Simulating Corruptions

The bqlearn.corruptions module in biquality-learn provides several functions to artificially create biquality datasets by introducing synthetic corruption. These functions can be used to simulate various types of label noise or imbalances in the dataset. We aim to ease the benchmark of biquality learning algorithms thanks to the corruption API, with a special touch on the reproducibility and standardization of these benchmarks for researchers.

Biquality Data

In the biquality data setup, there is no assumption on the difference in joint distribution between the two datasets, and it can cover a wide range of known problems. From the Bayes Formula:

\[\label{distribution-shift-equation} \mathbb{P}(X,Y) = \mathbb{P}(X \mid Y)\mathbb{P}(Y) = \mathbb{P}(Y \mid X)\mathbb{P}(X)\]

Distribution shift covers:

  • covariate shift \(\mathbb{P}_T(X)\neq\mathbb{P}_U(X)\)

  • concept drift \(\mathbb{P}_T(Y \mid X)\neq\mathbb{P}_U(Y \mid X)\)

  • class-conditional shift \(\mathbb{P}_T(X \mid Y)\neq\mathbb{P}_U(X \mid Y)\)

  • prior shift \(\mathbb{P}_T(Y)\neq\mathbb{P}_U(Y)\).

Especially modifying both the decision boundary and the feature distribution or class balance and class-conditional feature distribution at the same time lead to particularly complex distribution shifts.

Synthetic corruptions

Corrupted toy dataset.

Corruption API

Here is a brief overview of the functions available in the corruption module:

  • make_weak_labels(): Adds weak labels to a dataset by learning a classifier on a subset of the dataset and using its predictions as a new label.

  • make_label_noise(): Adds noisy labels to a dataset by randomly corrupting a specified fraction of the labels thanks to a given noise matrix.

  • make_instance_dependent_label_noise(): Adds instance-dependent noisy labels by corrupting a specified fraction of the labels with a probability depending on the sample and a given noise matrix.

  • uncertainty_noise_probability(): Computes the probability of corrupting a sample based on the predicted class probabilities of a given classifier.

  • make_feature_dependent_label_noise(): Adds instance-dependent noisy labels by corrupting a specified fraction of the labels with a probability depending on a random linear map between the features space and the labels space.

  • make_imbalance(): Creates an imbalanced dataset by oversampling or undersampling the minority class.

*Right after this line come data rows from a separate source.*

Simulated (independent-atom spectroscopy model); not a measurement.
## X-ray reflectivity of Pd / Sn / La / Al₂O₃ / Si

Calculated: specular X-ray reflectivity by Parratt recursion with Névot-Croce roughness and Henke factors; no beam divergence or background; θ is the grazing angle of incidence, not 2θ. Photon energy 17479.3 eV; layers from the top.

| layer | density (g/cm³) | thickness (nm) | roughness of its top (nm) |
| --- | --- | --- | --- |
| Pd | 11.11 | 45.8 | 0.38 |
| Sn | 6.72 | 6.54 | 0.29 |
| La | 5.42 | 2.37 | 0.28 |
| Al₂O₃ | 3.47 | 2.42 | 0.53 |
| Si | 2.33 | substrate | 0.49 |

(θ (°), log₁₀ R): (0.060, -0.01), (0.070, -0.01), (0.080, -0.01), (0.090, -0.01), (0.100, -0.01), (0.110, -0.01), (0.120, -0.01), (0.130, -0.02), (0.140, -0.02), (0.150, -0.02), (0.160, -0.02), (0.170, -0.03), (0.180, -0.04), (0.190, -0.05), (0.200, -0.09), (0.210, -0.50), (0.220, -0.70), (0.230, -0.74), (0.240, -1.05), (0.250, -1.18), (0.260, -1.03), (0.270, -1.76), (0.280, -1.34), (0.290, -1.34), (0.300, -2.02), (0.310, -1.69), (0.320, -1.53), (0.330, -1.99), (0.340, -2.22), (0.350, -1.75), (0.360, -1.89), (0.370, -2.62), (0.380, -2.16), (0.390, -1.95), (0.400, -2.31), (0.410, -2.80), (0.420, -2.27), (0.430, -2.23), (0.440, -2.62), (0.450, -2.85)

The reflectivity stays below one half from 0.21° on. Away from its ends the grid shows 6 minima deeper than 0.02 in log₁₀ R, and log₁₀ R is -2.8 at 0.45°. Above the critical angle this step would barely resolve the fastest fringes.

  • make_sampling_biais(): Creates a sampling bias by sampling not at random a subset of the dataset from the original dataset. The sampling scheme follows a Gaussian distribution with a shifted mean and scaled variance computed from the first principal component of a PCA.

These functions can be used to artificially create biquality datasets for testing and evaluating biquality learning algorithms.